Number One: Setting up a Google Adwords account in 30 minutes without real knowledge.
When you see the Google Advertising banner ad, telling you that you can get 75 dollars in free clicks, and you decide to try it, it seems easy. And it is, to some extent. Just sign up, give them a credit card, apply your credit, and you’re on your way. Easy, right?
But exactly where on you on your way to?
Sure, Google provided you with some basic tools to help you get started. And these tools will work at getting your website traffic. But what is the quality of that traffic? Remember, Google is in the business of giving you as much exposure as possible. This helps their bottom line. But not necessarily yours. Rarely do I find a situation where PPC Newbies don’t end up advertising far too broadly, wasting money on advertising on markets that have little chance of converting.

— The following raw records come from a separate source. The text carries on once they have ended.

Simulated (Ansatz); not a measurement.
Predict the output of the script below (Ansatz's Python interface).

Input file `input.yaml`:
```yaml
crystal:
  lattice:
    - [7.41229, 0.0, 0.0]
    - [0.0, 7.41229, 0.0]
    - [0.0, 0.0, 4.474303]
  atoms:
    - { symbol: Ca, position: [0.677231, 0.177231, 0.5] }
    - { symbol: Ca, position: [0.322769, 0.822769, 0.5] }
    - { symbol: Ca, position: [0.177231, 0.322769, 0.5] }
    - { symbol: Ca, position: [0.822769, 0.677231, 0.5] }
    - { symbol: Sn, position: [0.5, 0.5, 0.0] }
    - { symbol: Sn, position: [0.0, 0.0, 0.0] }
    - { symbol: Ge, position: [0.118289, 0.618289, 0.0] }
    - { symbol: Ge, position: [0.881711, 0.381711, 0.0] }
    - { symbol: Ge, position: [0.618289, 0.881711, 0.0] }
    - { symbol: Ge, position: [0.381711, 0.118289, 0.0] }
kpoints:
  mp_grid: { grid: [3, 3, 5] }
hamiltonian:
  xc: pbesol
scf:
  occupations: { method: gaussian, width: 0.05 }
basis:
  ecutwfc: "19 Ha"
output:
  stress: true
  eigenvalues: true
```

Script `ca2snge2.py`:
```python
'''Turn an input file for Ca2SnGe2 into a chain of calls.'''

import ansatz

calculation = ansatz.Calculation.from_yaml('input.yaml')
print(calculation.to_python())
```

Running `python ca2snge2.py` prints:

This mistake is exaggerated for firms which want limited budges, as the standard rule is: the lower the budget, the more targeted the campaign should be. The quickest wa to PPC failure is to have an overly broad campaign mixed with a low budets. Results will inevitably poor, at which point most companies will simply give up, which is a shame, since it’s not the concept of PPC that is flawed but merely the execution.
So can an Adwords campaign be set up in thirty minutes? Sure. Should it be? No. If you really want to set up a limited budget campaign yourself, do this: target your top 5 search terms, make sure the terms have traffic by using the keyword tool built into the interface, set it up geographically targeted, with just exact match and phrase match options along with plenty of negative terms applying.
And if what I just said is Greek to you, then you simply do not know enough to set up a successful Adwords campaign.
Number Two: Buying a basic Guide To Google Adwords, skimming through it on vacation, and deciding you’re ready rule the web.
It’s been said that a little learning is a dangerous thing. Nowhere is this more true than Google Adwords advertising. Skimming through a basic PPC guide will give you exactly that: the basics. The thing is, a successful Adwords campaign is the sum of inter-related parts. If everything isn’t done right, the results can be disastrous. If you really want to do it yourself, make sure you really study the guide so you understand all of it. What I’ve seen is that people start doing things according to the book for all the basic things but start taking shortcuts or missing things when they really matter.
- Geographic targeting?
- Google Partners?
- Display Network?
- All Devices?
- Ad Scheduling?
- Ad split testing?
These are all important questions to consider. And making the wrong choice on any of them can increase your costs exponentially.
So please, if you plan on becoming an Adwords expert, then actually become an expert. Don’t learn the basics and then believe you are an expert. It can cost you far more money than you save by doing it yourself.
Number Three: Blindly opting into the Display Network with automatic bidding.
This is one of the biggest mistakes an industrial advertiser can make, and also the most common. Letting Google decide where on its vast display network it will show your ad as well as how much to bid will rarely equate to a positive ROI. The Display network works best for items that are more impulse buys: weight loss, vitamins, online dating. The more technical the subject matter, the less likely the Display Network will be successful. Now that doesn’t mean you should forget it altogether. If your budget is high enough to warrant it, it can make sense to experiment with it. But the placements must be managed carefully for websites where your potential clients might be surfing.
We took over a large industrial PPC account for a firm that had opted in automatically to the Display Network with Automatic bidding. By turning this off, and moving the allocated budget to more targeted terms on the search network, we cut costs by over 50 percent (while improving click through rates) from this move alone.